For the technology industry, interesting times can bring great opportunity. We have recently seen a pretty major, if evolutionary, shift in architectures over the past decade and particularly in the past year, with the release by both Intel® and AMD® of their latest generation of CPU offerings. It is obvious to me that these changes are an indication by both CPU vendors that while CPU power is important – each has made improvements in compute power – it is becoming more important than ever to ensure that these higher-power CPUs are better able to interact with data and the outside world. Each vendor has made significant improvements in their PCIe and memory capacity as illustrated in the two charts below.

Interesting times 1

Looking at this jump in capability (especially from AMD), I begin to think about what this means for how we design and deploy solutions that could be dramatically improved by these new capabilities. Here are four examples:

Software Defined Storage solutions that can take advantage of more memory for buffering, storage class memory (SCM) for caching, and PCIe-native NVMe SSDs resulting in extremely high performance data access.

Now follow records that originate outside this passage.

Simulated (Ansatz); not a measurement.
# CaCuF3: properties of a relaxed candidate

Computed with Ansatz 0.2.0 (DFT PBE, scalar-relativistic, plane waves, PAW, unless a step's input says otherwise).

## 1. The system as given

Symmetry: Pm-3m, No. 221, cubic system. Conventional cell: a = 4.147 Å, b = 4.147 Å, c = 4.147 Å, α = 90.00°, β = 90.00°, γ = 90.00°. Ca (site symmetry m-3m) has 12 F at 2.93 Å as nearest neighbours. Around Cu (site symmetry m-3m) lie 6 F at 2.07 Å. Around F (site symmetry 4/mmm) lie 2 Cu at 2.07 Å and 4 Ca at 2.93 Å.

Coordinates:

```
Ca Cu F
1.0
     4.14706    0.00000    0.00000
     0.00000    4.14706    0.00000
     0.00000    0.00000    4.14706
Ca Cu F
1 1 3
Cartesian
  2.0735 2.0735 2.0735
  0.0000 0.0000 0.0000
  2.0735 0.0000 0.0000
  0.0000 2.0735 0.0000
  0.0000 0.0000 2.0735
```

In fact, we examined the new AMD EPYC® archictecture and looked at how the dramatic increase in the number of PCIe lanes and memory capacity will affect how you design and deploy storage-centric solutions based on maximizing one of several primary performance metrics: Capacity, Throughput and IOPS. Each of these criteria dictates different design strategies and put different demands on the design of a server platform that is suitable for each. You can read the details of our analysis in a new Micron white paper.
Artificial Intelligence and Machine Learning solutions that depend on high-performance graphics processing units (GPUs) to perform massive calculations on larger node-local data sets enabled by more and larger NVMe SSDs. Many of these solutions are dependent on advanced edge processing capabilities that are data intensive.
Cloud Data Center solutions that need to host data-centric applications such as SQL Server with the flexibility of hybrid hyper-converged infrastructures that balance compute, high-performance storage and high-bandwidth networking to potentially reduce the number of nodes to do the same amount of work while consuming less power, rack space and fewer software licenses.
Container infrastructures that are dependent on rapid deployment and scale to meet the growing “on-demand services” requirement from customers. SSDs can allow you to do more with less – devices, power & cooling, and latency.
Interesting times 2
There are many more solutions in which these new architectures will affect our design strategies. The flexibility to deploy more storage, more networking bandwidth, and more processing power in scale than we have never had access to before will allow our customers to create some really capable solutions that break the traditional cost curve for IT.

We truly do “live in interesting times” and I personally am excited about what these new architectures can enable. Micron’s goal is to provide you with the best possible memory and storage technology for your solutions by analyzing and understanding how these new architectures – and those still to come – will impact your solutions. As we continue to use and understand these new server architectures, we will be releasing more insights into the benefits that each may provide for your solutions and how best to design these solutions to meet your business requirements.

In the coming weeks we will dive a bit deeper into the topics mentioned above. In the meantime, may you continue to “live in interesting times” (for you history buffs, the prior link provides the interesting background on this old quote).